WWF Tilapia Aquaculture Dialogue Makes Asia Debut
The unique issues related to tilapia farming in Asia will be addressed in standards for certifying tilapia aquaculture products, which are under revision in response to feedback about fish farming in Asia received at the first Tilapia Aquaculture Dialogue meeting in that region.
The meeting, held in Kuala Lumpur, Malaysia, in August after the Tilapia 2007 conference, follows a series of tilapia dialogue meetings held in the United States over the past two years that have focused more on tilapia farming in the Americas than Asia.
"As we develop standards for tilapia aquaculture, it is critical to consider the issues related to tilapia farming that are unique to each major tilapia producing country, like the high number of small-scale and resource-limited producers in Asia" said Jose Villalon, director of the World Wildlife Fund's (WWF) Aquaculture Program. "That is why the dialogue meetings are multi-stakeholder, transparent and held in different regions. Since almost 80 percent of the world's tilapia is produced in China, we are excited about the level of engagement at the dialogue meeting in August."
Henning Gajhede Sorensen of Thai Tilapia Company, Ltd. concurs with Villalon. "Make no mistake about it, the Tilapia Aquaculture Dialogue is in Asia and we support it," said Sorenson. "We have been a little suspect of what has taken place prior to this meeting, but when the producers involved in the effort in the West - our competitors - took the time and spent the money to come to Asia, we knew this went beyond competition."

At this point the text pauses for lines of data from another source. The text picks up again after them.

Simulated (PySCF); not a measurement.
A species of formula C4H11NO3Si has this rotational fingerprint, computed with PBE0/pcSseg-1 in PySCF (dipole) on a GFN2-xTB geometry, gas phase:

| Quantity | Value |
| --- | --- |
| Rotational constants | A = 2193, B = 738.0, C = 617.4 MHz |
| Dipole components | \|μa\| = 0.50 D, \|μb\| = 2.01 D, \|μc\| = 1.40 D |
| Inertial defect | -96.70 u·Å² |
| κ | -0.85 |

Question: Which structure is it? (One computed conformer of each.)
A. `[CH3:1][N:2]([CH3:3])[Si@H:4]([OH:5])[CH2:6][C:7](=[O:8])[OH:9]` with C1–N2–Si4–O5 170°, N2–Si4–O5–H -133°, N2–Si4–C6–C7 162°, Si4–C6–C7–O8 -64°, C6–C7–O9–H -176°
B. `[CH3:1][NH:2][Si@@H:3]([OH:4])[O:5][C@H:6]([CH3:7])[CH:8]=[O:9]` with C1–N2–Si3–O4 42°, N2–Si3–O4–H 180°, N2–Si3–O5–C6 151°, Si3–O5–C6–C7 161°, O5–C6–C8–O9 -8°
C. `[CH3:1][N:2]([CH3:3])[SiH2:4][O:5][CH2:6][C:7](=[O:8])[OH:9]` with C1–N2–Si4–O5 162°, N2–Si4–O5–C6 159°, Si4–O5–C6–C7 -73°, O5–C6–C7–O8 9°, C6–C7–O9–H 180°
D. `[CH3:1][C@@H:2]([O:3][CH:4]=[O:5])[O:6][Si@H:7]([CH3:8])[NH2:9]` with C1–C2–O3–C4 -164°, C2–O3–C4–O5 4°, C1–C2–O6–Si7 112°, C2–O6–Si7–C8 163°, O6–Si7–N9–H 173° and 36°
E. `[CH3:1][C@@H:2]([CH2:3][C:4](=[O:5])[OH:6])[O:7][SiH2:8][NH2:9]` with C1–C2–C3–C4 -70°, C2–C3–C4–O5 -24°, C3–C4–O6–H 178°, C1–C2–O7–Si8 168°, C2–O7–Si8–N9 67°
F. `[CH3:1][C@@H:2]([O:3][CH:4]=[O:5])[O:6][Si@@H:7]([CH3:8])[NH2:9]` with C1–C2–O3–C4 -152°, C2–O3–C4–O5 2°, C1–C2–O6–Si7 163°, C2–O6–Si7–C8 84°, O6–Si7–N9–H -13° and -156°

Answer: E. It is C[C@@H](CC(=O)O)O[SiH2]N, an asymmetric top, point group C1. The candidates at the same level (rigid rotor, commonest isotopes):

A draft of the standards, which are expected to be posted for public review by the end of this year, will address the six main environmental impacts of tilapia farming, such as nutrient-rich effluents in the water and poorly-sited production facilities. Improved environmental conditions will, among other things, decrease the use of chemicals that have raised concerns worldwide about food safety.
Initiated by WWF, the tilapia dialogue meetings involve a diverse set of stakeholders whose goal is to ensure that the standards adequately address the industry's impacts on the environment and society. Participants include many of the world's top tilapia producers and buyers, members of the market chain, researchers, nonprofit organizations and government officials. They work under the direction of a six-member Steering Committee.
"I am excited to be part of the Steering Committee, as it is the most transparent and open process undertaken so far to address the development of standards" said Jim Cannon of Sustainable Fisheries Partnership, the newest member of the committee. Through his nongovernmental organization, Cannon works on aquaculture issues throughout Asia, particularly with tilapia farmers.
The majority of the discussion at the last dialogue meeting was about the indicators for eight principles agreed on by the dialogue members last year. Principles address utilizing feeds and feed management practices that make efficient use of available feed resources and optimize nutrient utilization; ensuring food safety and the quality of tilapia products, while reducing the risks to ecosystems; and employing best utilization practices to minimize the negative impacts of tilapia production on water resources. The indicators are expected to be finalized this year and, combined with the principles and criteria, will be the basis for creating the draft standards to be released for public comment. The draft standards will be open for public comment for a two- to four-month period, depending on the type and number of comments submitted. The standards are expected to be the first of their kind for a series of dialogues being held throughout the world. Dialogues are underway for salmon and shrimp. Mollusc and Pangasius dialogues will begin this Fall. The dialogues build on the previous multi-stakeholder work developed by the Consortium on Shrimp Farming and the Environment.